Marking the start of a nearly $1 billion project to replace the aging Gerald Desmond Bridge in the Port of Long Beach, elected officials, federal and state transportation leaders and port authorities gathered Monday to formally launch the project and recognize the successful efforts to obtain complete funding and approvals.
In addition to meeting the need for Port modernization and regional transportation improvement, the five-year construction project is expected to generate 4,000 jobs a year and more than $2 billion in economic activity, according to the Los Angeles County Economic Development Corporation. The new span will be higher to accommodate the newest, most efficient cargo ships and wider to handle the cars and trucks that travel the bridge each day.
“It’s a proud day for the City of Long Beach, the County and the State,” said Long Beach Mayor Bob Foster. “We acted — in time — to replace this aging bridge, and in so doing, we will build a landmark structure that will create jobs now and guarantee a stronger Port and smoother transportation network for the future.”
“As resources become increasingly scarce, addressing our current and future needs will require new forms of partnerships among government agencies and our private sector partners,” said California Business, Transportation and Housing Agency Secretary Dale Bonner.

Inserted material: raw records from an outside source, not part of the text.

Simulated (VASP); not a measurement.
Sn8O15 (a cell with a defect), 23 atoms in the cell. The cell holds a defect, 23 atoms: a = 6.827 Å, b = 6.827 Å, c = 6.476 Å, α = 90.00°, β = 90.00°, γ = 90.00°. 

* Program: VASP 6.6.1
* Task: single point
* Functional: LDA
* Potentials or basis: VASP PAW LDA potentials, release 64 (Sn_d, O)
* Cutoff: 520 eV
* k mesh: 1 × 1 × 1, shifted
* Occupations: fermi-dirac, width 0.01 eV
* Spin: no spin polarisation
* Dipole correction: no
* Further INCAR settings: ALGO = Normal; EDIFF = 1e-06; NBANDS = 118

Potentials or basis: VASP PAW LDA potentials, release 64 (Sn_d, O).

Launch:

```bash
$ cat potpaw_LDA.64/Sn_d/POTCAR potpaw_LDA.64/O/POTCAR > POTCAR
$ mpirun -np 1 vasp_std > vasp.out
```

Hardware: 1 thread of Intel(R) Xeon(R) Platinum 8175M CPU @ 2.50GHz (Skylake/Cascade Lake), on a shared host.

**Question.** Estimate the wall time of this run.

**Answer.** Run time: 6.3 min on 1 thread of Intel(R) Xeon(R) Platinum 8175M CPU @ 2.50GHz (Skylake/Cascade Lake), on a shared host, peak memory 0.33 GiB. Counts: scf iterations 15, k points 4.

“By working together, the agencies represented here today have devised a plan to create jobs sooner and accelerate the many public benefits of having a new bridge in place and well-maintained. Together, we will find innovative ways to continue investing in infrastructure, improving our environment, and increasing the operational efficiencies and overall competitiveness of the San Pedro Bay ports,” Bonner said.
The bridge replacement is a joint project by the California Department of Transportation and the Port of Long Beach, with funding also from the U.S. Department of Transportation and the Los Angeles County Metropolitan Transportation Authority.
“The new Gerald Desmond Bridge will reduce congestion, enhance safety and improve traffic flow,” said Caltrans Director Cindy McKim. “By undertaking bold projects like this one, we’re improving mobility and encouraging commerce across California.”
The Port and Caltrans are seeking firms that are qualified to take on the job to both design and build the new bridge. Design and preliminary construction could begin by mid-2011 and construction of the main bridge supports could start in early 2012.
“The new bridge will be designed to handle the traffic and cargo needs of the region—not just now, but well into the future,” said Nick Sramek, President of the Long Beach Board of Harbor Commissioners. “It’s time to get started!”
Of the $950 million needed for the bridge, $500 million will come from state highway transportation funds. Federal sources are expected to contribute about $300 million. The Port of Long Beach has pledged $114 million and Los Angeles County Metro is providing $28 million.
The 42-year-old Gerald Desmond Bridge is a vital route for trucked cargo, carrying about 15 percent of the nation’s containerized goods. It is also a critical link for commuters, who make up about 75 percent of bridge traffic. Thousands of vehicles use it to travel each day between Long Beach and San Pedro, and between Orange County and western Los Angeles County.